We live in an extremely networked and digitised world. There is virtually no area of life left that has not docked to the network. Be it trade and industry, the world of work or private life, we have all gone online. Every action that we perform leaves data behind. And this happens in bulk – connection data, device data, personal data, text files, image files, audio files – a huge volume of data. What’s more, in addition to the sheer volume, the number of links between the data itself and the number of different data types is also increasing
Relational databases (RDBMS) are increasingly reaching their limits, since they store data separately according to data type – in tables. Thus, they are not statically or conceptually designed for linked data. Consequently, as the number of connections increases, so does the number of tables that needs to be considered. This makes it unclear, difficult to maintain and slow in light of increasingly dynamic data.

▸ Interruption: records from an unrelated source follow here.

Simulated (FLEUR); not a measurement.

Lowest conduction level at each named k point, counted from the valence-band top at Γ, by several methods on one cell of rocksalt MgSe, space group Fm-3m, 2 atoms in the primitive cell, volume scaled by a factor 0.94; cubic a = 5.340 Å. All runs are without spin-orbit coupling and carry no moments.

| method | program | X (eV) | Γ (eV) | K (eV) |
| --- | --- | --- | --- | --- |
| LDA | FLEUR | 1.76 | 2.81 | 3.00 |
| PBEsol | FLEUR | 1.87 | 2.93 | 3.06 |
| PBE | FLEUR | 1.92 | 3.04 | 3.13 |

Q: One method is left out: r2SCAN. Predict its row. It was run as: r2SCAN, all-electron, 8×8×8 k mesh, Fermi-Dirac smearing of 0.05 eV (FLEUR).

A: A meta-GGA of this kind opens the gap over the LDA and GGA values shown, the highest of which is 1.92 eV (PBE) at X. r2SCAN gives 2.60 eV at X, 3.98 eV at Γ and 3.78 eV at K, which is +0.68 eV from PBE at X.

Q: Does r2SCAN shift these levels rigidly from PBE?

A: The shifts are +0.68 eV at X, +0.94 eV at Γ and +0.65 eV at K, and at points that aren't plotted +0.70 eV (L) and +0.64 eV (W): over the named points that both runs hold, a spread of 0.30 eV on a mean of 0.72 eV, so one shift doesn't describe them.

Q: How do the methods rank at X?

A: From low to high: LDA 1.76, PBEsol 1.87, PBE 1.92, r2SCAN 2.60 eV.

Another problem is the limited data model – a derivation of data types is not provided in most RDBMS. If new requirements are added, new tables often have to be added, which then need to be linked to existing tables. This can be solved by either creating a new table for each data type (normalisation) or by cramming the existing data table with fields from the derived types until it reaches its limit. Both provide relief to the database system, but it is disastrous for data analysts as they can no longer see which fields belong to which derivation or how they can aggregate data across tables or why tables in one specific constellation are connected – i.e. the background for connecting one table to another.
Not only SQL
For this reason, the NoSQL movement (“Not only SQL”) was a necessary step towards breaking out of the table schema of classical databases. Various approaches have been, and are being, tried out for this – from the Key Value Store to the improvement of RDBMS systems* to graph databases, which are the subject of this text.
*using the parameters consistency (C), availability/load distribution (A) and performance (P)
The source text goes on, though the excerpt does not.